A scholar (?) who presented today on the Book-TV
program a very interesting lecture on creative
nonfiction sort of credited Gay Talese and Tom Wolfe
with innovating the supposedly new way of writing
called creative nonfiction in the 1960s/1970s, but he
noted that Hemingway had done something awfully
similar in Death in the Afternoon (although he failed
to mention Green Hills of Africa, which by the
presenter's own definition, which he said he resented
being asked to give because the genre is a bit
slippery to define, also meets the criteria).

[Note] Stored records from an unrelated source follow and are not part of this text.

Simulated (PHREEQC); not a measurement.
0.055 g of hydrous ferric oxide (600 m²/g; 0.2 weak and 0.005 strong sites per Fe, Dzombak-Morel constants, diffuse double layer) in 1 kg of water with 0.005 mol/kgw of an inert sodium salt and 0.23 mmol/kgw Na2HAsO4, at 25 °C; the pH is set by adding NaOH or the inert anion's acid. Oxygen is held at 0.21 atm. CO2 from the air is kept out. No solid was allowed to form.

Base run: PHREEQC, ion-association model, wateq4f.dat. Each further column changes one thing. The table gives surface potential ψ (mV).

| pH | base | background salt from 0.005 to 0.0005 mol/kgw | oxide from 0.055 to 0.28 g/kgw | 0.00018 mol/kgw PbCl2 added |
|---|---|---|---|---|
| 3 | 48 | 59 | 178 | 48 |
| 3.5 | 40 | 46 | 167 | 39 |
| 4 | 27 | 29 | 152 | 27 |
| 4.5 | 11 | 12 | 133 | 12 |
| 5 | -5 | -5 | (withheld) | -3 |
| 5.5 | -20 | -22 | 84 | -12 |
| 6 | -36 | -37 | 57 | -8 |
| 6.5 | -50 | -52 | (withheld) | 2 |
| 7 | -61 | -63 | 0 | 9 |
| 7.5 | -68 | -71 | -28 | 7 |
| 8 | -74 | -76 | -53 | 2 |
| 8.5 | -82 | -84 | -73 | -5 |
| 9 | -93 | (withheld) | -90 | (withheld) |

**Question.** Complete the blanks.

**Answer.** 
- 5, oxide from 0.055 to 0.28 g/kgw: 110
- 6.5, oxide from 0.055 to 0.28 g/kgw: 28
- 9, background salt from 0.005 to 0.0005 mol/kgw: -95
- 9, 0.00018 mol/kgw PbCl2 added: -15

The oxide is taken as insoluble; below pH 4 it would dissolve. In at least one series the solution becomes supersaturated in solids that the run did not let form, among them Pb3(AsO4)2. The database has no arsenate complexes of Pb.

Now I truly regret that the presenter, whose name I
think was Lee Gutkind, has not read Innocents Abroad,
Roughing It, and an essay or two by the little know
former typesetter from Hannibal. He is such a minor
event in American literature that his name escapes me,
but I think it was Sam, or Mark, or Matthew, or Luke,
or John, Paul, George, or Ringo. Does anyone on this
list have any knowledge of this earlier attempter at
creative nonfiction--seems like he wrote an
autobiograghy also that was terribly creative, if not
downright sinfully invented at times. Not that I
quibble over a lie when it makes me laugh. This same
small light from Missouri may also have invented "the
new journalis" the way I see it in his Life on the
Mississippi if not in one of the other texts
mentioned, but that is for wiser heads to determine.